Barsa-Kelmes (alternative spelling Barsakelmes) is the largest island of the Aral Sea, which has a reputation of being a strange (and even cursed) place. It remains uninhabited even today (with exception of scientists of the Nature Preserve which is situated there), and was rarely visited before.
Kazakh people native to the area have tales of entire families that vanished on the island tracelessly, and legends (such as 'Koblandy-Batyr and Seven Brothers') about people that spent a day on Barsa-Kelmes only to find that decades are passed for those who left on the shores of Aral. In fact, the very name Barsa-Kelmes means Isle of No Return in Kazakh language.
Since the late 1950s there were reports of strange events that confirm the reputation of the island. An article published in 1959 tells about encounter with live pterosaur. The letter of the ship mechanic Timur Dzholdasbekov, written in the late 1980s, describes how he discovered 'a military base of sorts' during his trip on the island; when he returned on the next day, he found no buildings on the same place. In 1991, a major scientific expedition was planned to go there, but the USSR crumbled, stopping the plans for it.
All this made Barsa-Kelmes one of the key places in ex-USSR UFO lore.
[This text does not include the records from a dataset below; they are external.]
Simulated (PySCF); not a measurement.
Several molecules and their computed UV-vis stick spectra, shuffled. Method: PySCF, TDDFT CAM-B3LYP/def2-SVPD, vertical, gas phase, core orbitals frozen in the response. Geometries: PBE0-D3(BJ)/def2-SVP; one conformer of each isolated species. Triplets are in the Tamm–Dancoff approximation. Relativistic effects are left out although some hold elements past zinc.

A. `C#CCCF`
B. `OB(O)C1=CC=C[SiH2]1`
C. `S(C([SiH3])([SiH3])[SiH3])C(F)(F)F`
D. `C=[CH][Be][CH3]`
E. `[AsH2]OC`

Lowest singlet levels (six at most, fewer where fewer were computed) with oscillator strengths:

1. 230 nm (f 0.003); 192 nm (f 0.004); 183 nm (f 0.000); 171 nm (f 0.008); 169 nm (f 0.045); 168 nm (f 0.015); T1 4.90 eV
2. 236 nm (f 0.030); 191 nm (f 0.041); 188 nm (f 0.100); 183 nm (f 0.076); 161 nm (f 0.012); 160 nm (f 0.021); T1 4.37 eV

The island itself is not very big — 23x7 km — and mostly devoid of vegetation. Now, thanks to the shallowing of Aral, it is almost turned into in a peninsula, but hundreds of years ago almost only way to reach Barsa-Kelmes (especially for nomadic cattle-breeding Kazakhs) was a bridge of ice over the sea surface. In some years, due to severe storms that bridge didn't form, stranding the people on the island and dooming them to death of starvation. That's how 'vanishing families' legends came into existence.
The anomalous sightings and pterosaur attacks has even simplier explanation — it is a hoax.
In 1988, two SF fans, Sergey Lukianenko and Grigory Savich, both of which then lived in Alma-Ata, received a request from Moscow SF fans to investigate strange rumors about the Barsa-Kelmes. They haven't the means to do so; however, they were quick to cook two stories: 'an ancient legend of Koblandy-Batyr and Seven Brothers' and 'witness account of Timur Dzholdasbekov'. They sent their 'findings' back to Moscow.
They haven't expected the reaction that followed. Their stories were so spectacular that they were widely published in the press (including very prestigious Tekhnika Molodyozhi magazine), and expedition indeed was planned, but the plans were dropped when Lukianenko admitted that there weren't much to find on the island.
As for article of 1959, it was also found to be (a rather risky, given the time of publication) prank pulled by journalist G. Novozhilov.

However, these revelations weren't enough to turn off the conspiracy theorists and UFO enthusiasts.

Sources

Barsa-Kelmes entry in Wikipedia.
Lukianenko's account on making a hoax (in Russian.)

Game and Story Use

  • Assuming that hoax haven't happened, Barsa-Kelmes might be a weak spot in time-space continuum thet might allow us to visit the past (or beings from future visiting us…)
    • Rip van Winkel story happening in Central Asia is a possibility too…
  • For a setting that involves memetics (or investigation of strange rumors) it might be a story of meme that gone wild… with all that implies.